Imagine, now, the endless wire to be a ring which will move freely on either branch of the magnet, and its motions similar to those before described. Then, although the directions of the currents and motions of the ring will still observe the same relation to each other as before; each current, excepting in that part of the ring immediately between the branches of the magnet, will appear to change its direction, by the motions being made on this or that particular branch; as may be understood by looking at fig. 69, where the arrows indicate the directions of one and the same current in the ring when placed on different branches of the magnet. The imagination may possibly be assisted by considering the original ring to be split, or composed of two flat rims laid side by side, and susceptible of separation, excepting on one side, where they would still be held together. These two portions of the original ring being now placed on the poles of the magnet, one on each as in fig. 69, and moved from the poles towards the bend, would each carry a branch current from that excited in the whole part of the original ring situated more immediately between the magnetic poles. Behind the magnet, one of these branch currents would flow towards the spectator's right, and the other towards his left: whilst the main current between the branches of the magnet would flow directly from him. Reversing the motion of the wire would be attended with the usual vicissitudes in the direction of the current.

The apparent anomaly exhibited by these phenomena, which is a mere deception arising from the figure of the magnet requiring those parts of the ring not immediately between its branches to be placed towards the right of the spectator in one case, and towards his left in the other, has been productive of much mystery, wherever a perfect knowledge of the fundamental laws has been wanting. The same illusion is effected by operating with the poles of a bar magnet, provided they be placed in one and the same direction (say upwards) during the time they are employed.
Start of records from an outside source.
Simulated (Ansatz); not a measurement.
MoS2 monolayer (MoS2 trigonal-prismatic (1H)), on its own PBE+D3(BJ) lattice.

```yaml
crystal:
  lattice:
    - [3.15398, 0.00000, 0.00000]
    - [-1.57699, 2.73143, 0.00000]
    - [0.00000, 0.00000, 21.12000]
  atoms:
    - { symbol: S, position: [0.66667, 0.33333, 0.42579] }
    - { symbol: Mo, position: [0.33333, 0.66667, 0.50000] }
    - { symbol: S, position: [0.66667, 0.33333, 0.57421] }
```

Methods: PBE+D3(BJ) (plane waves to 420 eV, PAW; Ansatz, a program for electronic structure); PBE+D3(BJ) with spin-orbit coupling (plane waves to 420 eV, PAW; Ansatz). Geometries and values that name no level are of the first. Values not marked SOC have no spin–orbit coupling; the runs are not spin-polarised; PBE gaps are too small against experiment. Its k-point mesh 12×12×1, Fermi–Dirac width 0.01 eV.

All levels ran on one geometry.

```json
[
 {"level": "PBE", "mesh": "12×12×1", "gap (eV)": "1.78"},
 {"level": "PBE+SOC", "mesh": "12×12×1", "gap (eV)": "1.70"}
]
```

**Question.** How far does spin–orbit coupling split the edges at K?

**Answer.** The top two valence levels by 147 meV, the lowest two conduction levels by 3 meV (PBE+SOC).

All that has been said about rings apply to helices of every description.

By discovering a similar illusion in M. Ampère's beautiful experiment in which a magnet rotates on its axis, I was enabled to rotate a large magnetic bar, by causing two electric currents to traverse, each half its length, from its poles to its centre, or conversely; which currents, according to the views

previously taken of the nature of the action, ought to have counteracted each other's effect.

4th. Let the bar N, S, fig. 68, be a cylinder of soft iron, and O the section of a wire placed at right angles to it. If, now, the iron bar be converted into a magnet, similar to that represented by the figure, by the application of the poles of permanent magnets at its extremities, polar magnetic lines will start from its surface on every side; and those on the right side will advance upon the wire O, and thus give the exciting impressions, and cause an electric current in the wire, whose direction will be from the spectator (See positions 6 and 7.). But when the permanent magnetic poles are withdrawn from the iron cylinder N, S, the electric current in the section O will be reversed; being then caused by those magnetic lines exterior to the wire, which, by rushing towards their native bar, give the exciting impressions.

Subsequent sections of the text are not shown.